SINGAPORE/SYDNEY (Reuters) – Workers at Chevron’s liquefied natural gas (LNG) projects in Australia, which produce 5.1% of the world’s supply of the super-chilled fuel, went on strike on Friday after mediation talks ended without a deal.
WHAT’S NEXT?
Unions kicked off action with short work stoppages and bans on certain tasks, but plan to escalate to a total strike within two weeks if there is no deal.
Until next Wednesday, workers will stop work for up to 11 hours in several blocks per day and refuse to perform certain tasks, including working overtime. If there is still no deal by then, the unions will completely stop work for two weeks.
A week of negotiations run by a federal mediator ended on Friday without agreement, and no further talks are planned for now.
A union representative who declined to be named told Reuters on Friday the union remained available for talks but added: “we’ll be digging in for extensive [protected industrial] action.”
Chevron has said it would continue to take steps to maintain operations if any disruptions occur, without giving details.
WHAT WILL BE THE IMPACT ON PRICE AND OUTPUT?
Australia was the world’s largest LNG exporter last year, shipping out 80.9 million metric tons of the fuel in 2022 versus 79 million tons in 2021, according to the International Gas Union.
The bulk of LNG exports from Chevron’s Gorgon and Wheatstone facilities head to Japan, followed by South Korea, China and Taiwan.
“We expect an unscheduled outage will likely deliver some short-term spot price volatility, given we believe the global LNG market remains finely balanced,” said National Australia Bank (NAB) analyst Baden Moore.
“Duration of the outage will be critical.”

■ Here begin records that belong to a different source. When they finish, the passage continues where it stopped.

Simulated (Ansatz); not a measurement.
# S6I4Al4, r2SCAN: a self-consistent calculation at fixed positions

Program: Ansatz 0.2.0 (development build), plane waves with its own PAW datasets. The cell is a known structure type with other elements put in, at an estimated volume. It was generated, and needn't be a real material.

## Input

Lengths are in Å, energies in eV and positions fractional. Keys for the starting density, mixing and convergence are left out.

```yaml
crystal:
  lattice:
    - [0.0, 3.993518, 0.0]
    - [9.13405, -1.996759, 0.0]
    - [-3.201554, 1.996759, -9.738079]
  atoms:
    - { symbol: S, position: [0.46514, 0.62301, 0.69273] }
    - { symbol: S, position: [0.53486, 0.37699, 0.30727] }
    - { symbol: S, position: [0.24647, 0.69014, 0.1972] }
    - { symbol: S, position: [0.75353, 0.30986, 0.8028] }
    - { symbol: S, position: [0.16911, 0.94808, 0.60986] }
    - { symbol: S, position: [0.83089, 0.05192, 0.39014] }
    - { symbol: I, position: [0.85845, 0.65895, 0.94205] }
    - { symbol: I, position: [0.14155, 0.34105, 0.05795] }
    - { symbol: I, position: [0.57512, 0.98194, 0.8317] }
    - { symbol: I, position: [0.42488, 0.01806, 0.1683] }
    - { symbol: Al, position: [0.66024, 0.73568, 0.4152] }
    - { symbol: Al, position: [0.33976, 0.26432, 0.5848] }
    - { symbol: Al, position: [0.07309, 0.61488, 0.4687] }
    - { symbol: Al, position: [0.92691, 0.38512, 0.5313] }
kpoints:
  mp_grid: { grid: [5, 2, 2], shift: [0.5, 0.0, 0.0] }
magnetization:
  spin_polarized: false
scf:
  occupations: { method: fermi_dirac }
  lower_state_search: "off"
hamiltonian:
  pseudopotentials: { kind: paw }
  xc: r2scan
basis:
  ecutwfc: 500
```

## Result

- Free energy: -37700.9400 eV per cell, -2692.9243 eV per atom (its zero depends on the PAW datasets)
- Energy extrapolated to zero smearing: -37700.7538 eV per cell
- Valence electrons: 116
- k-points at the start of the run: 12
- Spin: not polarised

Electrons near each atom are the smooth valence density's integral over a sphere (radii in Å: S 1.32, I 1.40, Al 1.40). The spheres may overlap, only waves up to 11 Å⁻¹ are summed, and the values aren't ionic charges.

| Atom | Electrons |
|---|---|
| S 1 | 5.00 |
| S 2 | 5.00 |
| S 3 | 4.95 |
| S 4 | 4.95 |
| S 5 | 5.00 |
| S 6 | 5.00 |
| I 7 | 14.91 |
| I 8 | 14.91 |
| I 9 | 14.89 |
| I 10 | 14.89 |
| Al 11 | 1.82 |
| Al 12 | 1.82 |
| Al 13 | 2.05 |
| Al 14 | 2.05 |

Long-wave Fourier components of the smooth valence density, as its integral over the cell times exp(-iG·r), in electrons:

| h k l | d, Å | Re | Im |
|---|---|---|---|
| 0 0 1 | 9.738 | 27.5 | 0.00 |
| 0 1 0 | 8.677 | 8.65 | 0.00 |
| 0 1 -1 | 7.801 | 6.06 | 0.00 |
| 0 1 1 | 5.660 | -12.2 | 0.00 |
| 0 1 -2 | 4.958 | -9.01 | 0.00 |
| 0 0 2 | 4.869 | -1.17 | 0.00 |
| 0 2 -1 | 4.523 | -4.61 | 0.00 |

Based on preliminary calculations by data intelligence firm ICIS, the work stoppages through to Sept. 14 would see limited impact, with around 95,000 tons or one-and-a half cargoes worth of LNG output removed from the market.
Escalations into a full-scale strike would see a wider-ranging impact on output.
HOW LONG WILL INDUSTRIAL ACTION LAST?
Several industry experts have downplayed the risk of a prolonged strike, pointing to short delays this week by the union in starting action, as well as the recent resolution of a similar impasse with LNG workers at Woodside Energy Group, as positive signs.
NAB’s Moore said that Woodside’s negotiations with the unions are likely to provide a useful benchmark to finalise terms for Chevron.
WHAT’S AT STAKE FOR LNG MARKETS?
A prolonged strike could disrupt exports and raise prices of LNG, which is used for electricity generation.
European gas prices have been volatile in recent weeks over the labour unrest in Australia and spiked as much as 14% after Friday’s news.
Volatility in global gas prices despite relatively high inventories across Asia and Europe underscores market sensitivity to potential disruptions, which has increased for most commodities after Russia’s invasion of Ukraine last year led to a spike in prices.
WHAT’S THE DISAGREEMENT?
The two sides are at odds over issues including pay, job security, rosters and rules around overtime and transfers between Chevron facilities.
The failure to reach a deal contrasts with Woodside, which averted strikes at its nearby North West Shelf LNG facility last month in a deal with the same unions. The agreement included higher salaries for workers, and made it harder for the company to hire contractors or change rosters.
The same union alliance also secured agreements last year with Shell and Inpex at their LNG facilities in Western Australia. The deal with Shell was preceded by prolonged strikes that ultimately cost the company about $1 billion in lost exports from its Prelude floating LNG site.
Chevron said the unions had demanded terms “above and beyond” others in the industry. The unions said pay demands were in line with agreements struck at Shell, Inpex and Woodside.
The union alliance has previously said it locked in base annual pay between A$265,000 and A$365,000 in its deal with Woodside.